The highest political position Wolsey attained was Lord Chancellor, the King's chief adviser (formally, as his successor and disciple Thomas Cromwell was not). In that position, he enjoyed great freedom and was often depicted as an alter rex (other king). After failing to negotiate an annulment of Henry's marriage to Catherine of Aragon, Wolsey fell out of favour and was stripped of his government titles. He retreated to York to fulfill his ecclesiastical duties as Archbishop of York, a position he nominally held, but had neglected during his years in government. He was recalled to London to answer to charges of treason — a common charge used by Henry against ministers who fell out of favour — but died en route of natural causes.

Early life

Thomas Wolsey was born circa 1473, the son of Robert Wolsey of Ipswich and his wife Joan Daundy.[2] His father was widely thought to have been a butcher[3] and a cattle dealer.[4]

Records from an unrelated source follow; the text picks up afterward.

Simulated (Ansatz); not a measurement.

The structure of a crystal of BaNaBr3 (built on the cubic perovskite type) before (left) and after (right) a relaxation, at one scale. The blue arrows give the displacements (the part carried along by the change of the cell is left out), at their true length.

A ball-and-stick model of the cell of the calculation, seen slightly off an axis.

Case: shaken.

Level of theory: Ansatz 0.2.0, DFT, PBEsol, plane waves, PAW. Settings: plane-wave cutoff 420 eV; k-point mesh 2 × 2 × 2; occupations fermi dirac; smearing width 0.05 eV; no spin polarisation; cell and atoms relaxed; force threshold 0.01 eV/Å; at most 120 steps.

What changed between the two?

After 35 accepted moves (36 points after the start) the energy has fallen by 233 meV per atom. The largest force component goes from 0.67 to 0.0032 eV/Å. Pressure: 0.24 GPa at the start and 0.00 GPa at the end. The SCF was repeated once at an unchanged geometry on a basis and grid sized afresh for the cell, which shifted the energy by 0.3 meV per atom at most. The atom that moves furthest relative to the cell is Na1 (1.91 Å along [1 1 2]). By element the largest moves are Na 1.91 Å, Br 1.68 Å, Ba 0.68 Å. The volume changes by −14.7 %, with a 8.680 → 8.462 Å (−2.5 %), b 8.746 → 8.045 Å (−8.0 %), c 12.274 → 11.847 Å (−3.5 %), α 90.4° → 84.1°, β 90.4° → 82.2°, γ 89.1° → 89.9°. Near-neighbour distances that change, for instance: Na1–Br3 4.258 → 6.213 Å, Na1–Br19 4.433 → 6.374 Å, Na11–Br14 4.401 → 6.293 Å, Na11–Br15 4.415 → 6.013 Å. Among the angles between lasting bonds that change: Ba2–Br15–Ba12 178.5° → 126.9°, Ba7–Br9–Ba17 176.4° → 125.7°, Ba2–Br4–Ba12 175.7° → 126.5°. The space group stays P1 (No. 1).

Thomas Wolsey attended Ipswich School[5] and Magdalen College School before studying theology at Magdalen College, Oxford. On 10 March 1498, he was ordained a priest in Marlborough,[6] Wiltshire and remained in Oxford, first as the Master of Magdalen College School before quickly being appointed the dean of divinity. Between 1500 and 1509 he held the living of Church of Saint Mary, Limington, in Somerset.[7] In 1502, he left and became a chaplain to Henry Deane, archbishop of Canterbury, who died the following year.[2] He was then taken into the household of Sir Richard Nanfan, who trusted Wolsey to be executor of his estate. After Nanfan's death in 1507, Wolsey entered the service of Henry VII.

It was to Wolsey's advantage that Henry VII had introduced measures to curb the power of the nobility and was prepared to favour those from more humble backgrounds.[8] Henry VII appointed Wolsey royal chaplain.[9] In this position Wolsey was secretary to Richard Foxe, who recognized Wolsey's innate ability and dedication and appreciated his industry and willingness to take on tedious tasks.[10] Thomas Wolsey's remarkable rise to power from humble origins can be attributed to his high level of intelligence and organisation, his extremely industrious nature, his driving ambition for power, and the rapport he was able to achieve with the King. In April 1508, Wolsey was sent to Scotland to discuss with King James IV rumours of the renewal of the auld alliance.[11]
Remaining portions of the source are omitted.